FS#10974 - Adapt dct32 to mpc codec

Attached to Project: Rockbox
Opened by Andree Buschmann (Buschel) - Saturday, 06 February 2010, 19:15 GMT
Last edited by Andree Buschmann (Buschel) - Sunday, 07 February 2010, 14:09 GMT
Task Type Patches
Category Codecs
Status Closed
Assigned To No-one
Operating System All players
Severity Low
Priority Normal
Reported Version Release 3.4
Due in Version Undecided
Due Date Undecided
Percent Complete 100%
Votes 0
Private No


mpc's calc_next_V() uses a special dct32 implementation with the disadvantage of possible internal overflows. To avoid such overflows pre- and postscaling is applied which slows down the decoding speed by a few 0.1 MHz's.

As mpc uses generally the same filterbanks and dct's as mp3 I have adapted the libmad dct32-implementation to mpc. The c-version is about 0.3 MHz faster as mpc svn. Interestingly the asm'ed version is about 1.2-1.4 MHz slower as the dct32 c-version.

The asm'ed dct32 could be further optimized via using s0.31 format for the coefficients and dropping one bit of precision in the result of the multiplication (just keep the upper dword of the 64 bit result). Or even dropping 4 bits of precision when using the s3.28 coefficients like they are defined now (mpc even drops 5 bits, nevertheless there is no change in the output). Doing so will save 0.2-0.4 MHz but will not reach the speed of the c-version of dct32.

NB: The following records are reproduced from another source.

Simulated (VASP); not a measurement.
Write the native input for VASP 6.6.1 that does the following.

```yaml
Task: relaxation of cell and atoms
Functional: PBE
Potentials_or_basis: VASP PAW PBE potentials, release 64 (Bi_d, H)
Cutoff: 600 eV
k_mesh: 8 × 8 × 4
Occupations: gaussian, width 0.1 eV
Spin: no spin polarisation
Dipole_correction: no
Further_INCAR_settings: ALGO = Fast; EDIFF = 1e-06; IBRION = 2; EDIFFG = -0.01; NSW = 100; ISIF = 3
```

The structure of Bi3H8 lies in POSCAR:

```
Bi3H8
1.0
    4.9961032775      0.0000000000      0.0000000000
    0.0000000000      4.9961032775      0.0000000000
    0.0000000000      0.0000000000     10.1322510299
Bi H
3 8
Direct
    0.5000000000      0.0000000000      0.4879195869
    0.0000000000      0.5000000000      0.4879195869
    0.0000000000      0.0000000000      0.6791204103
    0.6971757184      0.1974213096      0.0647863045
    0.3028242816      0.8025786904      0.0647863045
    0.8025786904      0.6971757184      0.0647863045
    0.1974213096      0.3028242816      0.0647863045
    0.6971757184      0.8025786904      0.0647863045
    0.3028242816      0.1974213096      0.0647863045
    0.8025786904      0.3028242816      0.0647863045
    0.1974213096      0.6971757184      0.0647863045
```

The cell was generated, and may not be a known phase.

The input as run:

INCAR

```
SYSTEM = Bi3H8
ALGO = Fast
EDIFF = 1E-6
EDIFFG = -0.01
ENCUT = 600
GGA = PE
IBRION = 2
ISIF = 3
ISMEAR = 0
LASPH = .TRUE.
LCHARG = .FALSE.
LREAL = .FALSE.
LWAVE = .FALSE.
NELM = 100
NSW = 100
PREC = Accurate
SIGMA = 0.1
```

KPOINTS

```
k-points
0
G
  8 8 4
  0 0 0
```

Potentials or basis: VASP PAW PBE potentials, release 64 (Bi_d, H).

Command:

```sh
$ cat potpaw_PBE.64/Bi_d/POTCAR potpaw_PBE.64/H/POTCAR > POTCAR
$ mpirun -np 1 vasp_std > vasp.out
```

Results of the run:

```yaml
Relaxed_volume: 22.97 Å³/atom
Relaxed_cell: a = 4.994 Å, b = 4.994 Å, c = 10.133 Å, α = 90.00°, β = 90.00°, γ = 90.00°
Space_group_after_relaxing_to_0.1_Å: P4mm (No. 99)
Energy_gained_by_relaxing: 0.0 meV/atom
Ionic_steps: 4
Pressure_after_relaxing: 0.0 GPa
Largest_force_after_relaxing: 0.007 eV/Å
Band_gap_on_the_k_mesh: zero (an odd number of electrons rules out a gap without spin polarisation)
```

I am especially interested in tests with non-ARM targets. Is the overall volume correct or is it clipped or too low?
This task depends upon

Closed by  Andree Buschmann (Buschel)
Sunday, 07 February 2010, 14:09 GMT
Reason for closing:  Accepted
Additional comments about closing:  submitted with r24544
Comment by Andree Buschmann (Buschel) - Saturday, 06 February 2010, 21:18 GMT
Next step:
- moved mirroring N/2 to N output into mpc_dct32()
- removed old calc_new_v() function
- removed asm'ed dct32 (for now)
- removed old (unused) OPTIMIZE_SPEED option that had impact on output accuracy
- moved mpc_dct32() to IRAM on targets with large IRAM

Tested on iPod5G and PCSim and works fine. Decoding speed on my testsample went from 23.3 MHz (svn) to 22.1 MHz. So, speed up is about +5%.

Please test on other targets -- especially on Coldfire.
Comment by Andree Buschmann (Buschel) - Sunday, 07 February 2010, 14:04 GMT
Last patch version:
- use costab with max precision (s0.31)

Comparing the decoding output of svn against this patched version there is a maximum difference of +/- 1 sample for 16 bit precision. This is expected.

Speed up on ARM (iPod 5.5G): 23.3 -> 22.2 MHz (+5%)
Speed up on Coldfire (M5): 22.4 -> 20.0 MHz (+12%)